I am learning that there isn't really a time-frame for homesickness. While my homesickness significantly decreased within the first week, it still hits me every now and then. Like when I am driving/riding around Manitowoc, noticing how starkly different it is from Grand Rapids. Today I not only did that, but I also spent some time looking across Lake Michigan, noticing more than ever how one cannot see the other side of the lake.
What do I miss? Everything. Even the things I took forgranted: car horns, people yelling in the street, protesters of the war downtown, people praying on street corners, sirens, hearing the train, buildings, overpopulated squirrels who eat human food, etc. Yet, life in the country has it's perks as well. It's actually dark at night. Truly dark. There's no streetlights that make me want to close my blinds, and I am sure that if I thought to do it, I could go outside and look at the stars. Wow, I need to do that! I also can open a window at night without worrying about who might use it as an entryway. The country comes with it's own sounds, it just takes longer to notice them. Most of the time I just hear silence, but when I stop and pay attention, I hear birds singing, I hear the leaves on the trees, I hear Sisters laughing together in the distance. Some day this will become my new "familiar."

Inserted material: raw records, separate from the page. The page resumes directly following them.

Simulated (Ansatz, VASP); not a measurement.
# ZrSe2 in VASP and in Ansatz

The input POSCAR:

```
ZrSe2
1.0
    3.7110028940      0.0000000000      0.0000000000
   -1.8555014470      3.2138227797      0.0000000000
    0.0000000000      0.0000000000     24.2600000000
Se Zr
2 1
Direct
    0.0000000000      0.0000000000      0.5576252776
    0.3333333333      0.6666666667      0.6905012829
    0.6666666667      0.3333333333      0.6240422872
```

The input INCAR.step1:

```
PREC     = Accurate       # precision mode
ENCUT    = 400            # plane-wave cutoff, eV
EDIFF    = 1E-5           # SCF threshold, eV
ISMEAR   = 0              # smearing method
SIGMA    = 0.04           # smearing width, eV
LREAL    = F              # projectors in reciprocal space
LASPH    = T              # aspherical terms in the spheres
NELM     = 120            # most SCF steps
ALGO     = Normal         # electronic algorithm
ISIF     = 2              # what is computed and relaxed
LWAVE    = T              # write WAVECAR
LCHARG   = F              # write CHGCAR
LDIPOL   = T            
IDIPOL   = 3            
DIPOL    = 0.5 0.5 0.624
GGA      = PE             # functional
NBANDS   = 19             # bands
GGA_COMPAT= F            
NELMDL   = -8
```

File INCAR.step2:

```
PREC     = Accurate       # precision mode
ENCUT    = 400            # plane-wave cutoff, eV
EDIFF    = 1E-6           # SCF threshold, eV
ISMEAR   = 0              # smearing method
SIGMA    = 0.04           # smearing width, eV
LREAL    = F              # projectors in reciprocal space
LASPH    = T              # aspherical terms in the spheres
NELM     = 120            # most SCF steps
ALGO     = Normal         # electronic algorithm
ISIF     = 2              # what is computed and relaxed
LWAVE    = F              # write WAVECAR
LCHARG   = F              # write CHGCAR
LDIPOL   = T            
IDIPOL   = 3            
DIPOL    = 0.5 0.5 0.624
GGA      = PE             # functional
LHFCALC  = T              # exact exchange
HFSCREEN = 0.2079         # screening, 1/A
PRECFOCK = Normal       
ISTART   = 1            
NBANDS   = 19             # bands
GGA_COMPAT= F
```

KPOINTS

One of the nice things about being Catholic is that the mass is the same wherever you go. The nice thing about believing in God is that you know that as many things change in our lives, God remains constant. I have been hearing that so many times while I have been here, and it's very comforting. I don't know if I've been hearing it at the Liturgy of the Hours or at Mass or what, but it always gives me peace. Probably Liturgy of the Hours. Wow, I did not know I would love the Liturgy of the Hours this much. Before coming to the convent, I hadn't paid much attention to the book of Psalm. Now I look forward to praying with them! It's my new favorite book in the Bible. I just love how honest the writer(s) of the Psalms are. They express the full range of human emotions, and are very frank and real with God. It's incredible.